Most of the New York reviewers loved This and the big-boy critics Charles Isherwood of the New York Times and John Simon at Bloomberg.com have kind things to say about Happy Now? too. But both shows just got on my nerves. I mean
don't women—and women playwrights in particularhave more to say than this? 

Maybe it’s because I don’t have kids.  Or because most of my gay male friends are in decades-long relationships and have active social and sexual lives of their own. Or because the very busy women I know just suck it up and get on with doing what they have to do. But all this yuppie whining just makes me grumpy. 

February 6, 2010

"Time Stands Still" is Time Well Spent

I always feel as though I want to move into the sets at Manhattan Theatre Club productions.  And I totally felt that way about the funky Brooklyn loft that John Lee Beatty has designed for Time Stands Still, Donald Margulies' thought-provoking drama about two war-ravaged journalists.

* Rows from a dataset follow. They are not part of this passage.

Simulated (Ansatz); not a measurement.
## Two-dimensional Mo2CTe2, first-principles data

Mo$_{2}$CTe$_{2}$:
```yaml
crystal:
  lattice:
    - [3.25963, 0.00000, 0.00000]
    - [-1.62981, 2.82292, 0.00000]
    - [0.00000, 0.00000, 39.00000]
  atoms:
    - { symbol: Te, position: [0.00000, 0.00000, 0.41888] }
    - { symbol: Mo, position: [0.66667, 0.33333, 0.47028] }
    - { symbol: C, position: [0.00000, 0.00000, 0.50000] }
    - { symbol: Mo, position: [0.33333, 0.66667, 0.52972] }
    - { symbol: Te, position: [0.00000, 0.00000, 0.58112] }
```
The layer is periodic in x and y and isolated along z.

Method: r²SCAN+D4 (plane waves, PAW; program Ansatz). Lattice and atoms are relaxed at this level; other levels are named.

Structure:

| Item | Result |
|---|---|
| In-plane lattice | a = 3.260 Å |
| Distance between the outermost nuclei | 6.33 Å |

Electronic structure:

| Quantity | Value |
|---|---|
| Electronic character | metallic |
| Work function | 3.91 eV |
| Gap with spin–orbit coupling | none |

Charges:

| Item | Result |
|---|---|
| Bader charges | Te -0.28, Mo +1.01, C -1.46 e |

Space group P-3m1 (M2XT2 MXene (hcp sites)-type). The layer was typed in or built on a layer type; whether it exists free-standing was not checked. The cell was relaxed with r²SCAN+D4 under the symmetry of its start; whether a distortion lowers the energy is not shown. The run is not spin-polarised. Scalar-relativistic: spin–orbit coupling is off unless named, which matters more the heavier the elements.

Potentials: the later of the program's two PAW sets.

But I don’t at all envy the lives of the play’s characters.  I tried working as a journalist in a war zone during the mid-80s and it didn’t work for me.  Too scary. Too lonely. Too emotionally draining. The folks who excel at that work are a rare and complex breed and they make fine subjects in this play about the costs of constantly coming face-to-face with the world’s horrors.

The play opens when Sarah, a celebrated war photographer, has returned home after being badly wounded in a car bombing in Iraq. Her partner Jamie, a print journalist, had left a few weeks before bearing his own wounds. The plot centers around their attempts to recuperate and rebuild their lives. The injuries they’ve suffered seem obvious at first but as the play progresses, deeper damage is revealed.

People with first-hand knowledge about a subject can be picky when the world they know is portrayed on stage or on screen (my musician husband K is always rolling his eyes at fictional portrayals of musicians) and so, after having spent my career in the news business, I was prepared to find fault with the play’s depiction of journalists and the work we do. But what I saw rang true. 

Margulies, who won the Pulitzer Prize for Dinner With Friends about a couple trying to hold on to their marriage in the wake of their best friends’ divorce, obviously knows how to do relationship drama.  But here he also pulls off the trick of making what is essentially an ideas play (what responsibility do journalists have to the subjects they cover? how voyeuristic is watching the suffering of others?) into an affective personal story. 


He is also well served by his frequent collaborator director Daniel Sullivan, who establishes just the right tone of unfussy authenticity.  And the acting is so fine that both K and I felt as though we were peeping toms, peering through a window at real people.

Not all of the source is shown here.